Doing things by the book in the Middle Ages

Painting of the Life of Saint Etheldreda (1455; detail), attributed to Robert Pygot. Society of Antiquaries, London. Photo courtesy Department of Conservation, Ursula Griffiths; © The Courtauld

Reviews

Doing things by the book in the Middle Ages

By Francesca Peacock, 4 June 2026

Painting of the Life of Saint Etheldreda (1455; detail), attributed to Robert Pygot. Society of Antiquaries, London. Photo courtesy Department of Conservation, Ursula Griffiths; © The Courtauld

The lives of Benedictine monks and nuns have much to teach us, if a display of medieval and contemporary art at the Sainsbury Centre is anything to go by

Francesca Peacock

4 June 2026

There are thought to be fewer than 500 Benedictine monks and nuns left in the UK, scattered across a handful of Catholic and Church of England monasteries. It’s a number that would have been inconceivable in the High Middle Ages, when by some estimates the cloistered religious accounted for as much as one per cent of the total population.

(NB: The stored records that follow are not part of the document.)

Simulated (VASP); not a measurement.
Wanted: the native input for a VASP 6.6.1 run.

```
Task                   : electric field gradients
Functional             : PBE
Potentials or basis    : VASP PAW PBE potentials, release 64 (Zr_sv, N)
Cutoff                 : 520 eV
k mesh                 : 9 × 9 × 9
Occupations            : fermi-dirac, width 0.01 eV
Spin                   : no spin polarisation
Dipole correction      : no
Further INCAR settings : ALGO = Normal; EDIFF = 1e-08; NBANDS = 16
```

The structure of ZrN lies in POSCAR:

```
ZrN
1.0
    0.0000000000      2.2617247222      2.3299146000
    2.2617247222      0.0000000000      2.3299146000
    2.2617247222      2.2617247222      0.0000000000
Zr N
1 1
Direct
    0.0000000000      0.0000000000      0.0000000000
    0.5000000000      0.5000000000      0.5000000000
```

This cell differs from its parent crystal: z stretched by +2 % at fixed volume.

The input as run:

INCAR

Benedictine monks and nuns take their name from the Rule of Saint Benedict, a sixth-century guide for managing religious lives. The Benedictines were the most numerous order in pre-Reformation Europe; they owned land, built grand cathedrals and commissioned ornate manuscripts. Their rule was strict – they took vows of poverty and stability, promising to remain in one community for the duration of their life – but with some flexibility. Saint Benedict was famous for his provision that half a bottle of wine a day should be sufficient for each monk or nun.

A page from the Picture-book of saints (13th century), England. Photo: © Fitzwilliam Museum, University of Cambridge

It is difficult to imagine how an entire exhibition could be dedicated to one monastic order’s guiding regulations, but the Sainsbury Centre’s excellent, expansive show ‘Living by the Rule’ moves beyond the letter of the law (here immortalised in the earliest extant copy of the Rule, the Hatton Codex, written in uncial script at the turn of the eighth century) to explore what it means to live with obedience and be moulded by external constraints. Ornate croziers carried by abbots are displayed alongside nuns’ gold rings; archival documents chiding monks for wearing ‘slippers tied with red silk bows’ are paired with wooden mazers for drinking ale. There are also contemporary works in the exhibition, including prints by Tacita Dean and pinhole photographs by Elizabeth Price. One of the medieval misericords that appears in archival footage in Price’s Turner Prize-winning film, The Woolworths Choir of 1979 (2012), is displayed near her video installation.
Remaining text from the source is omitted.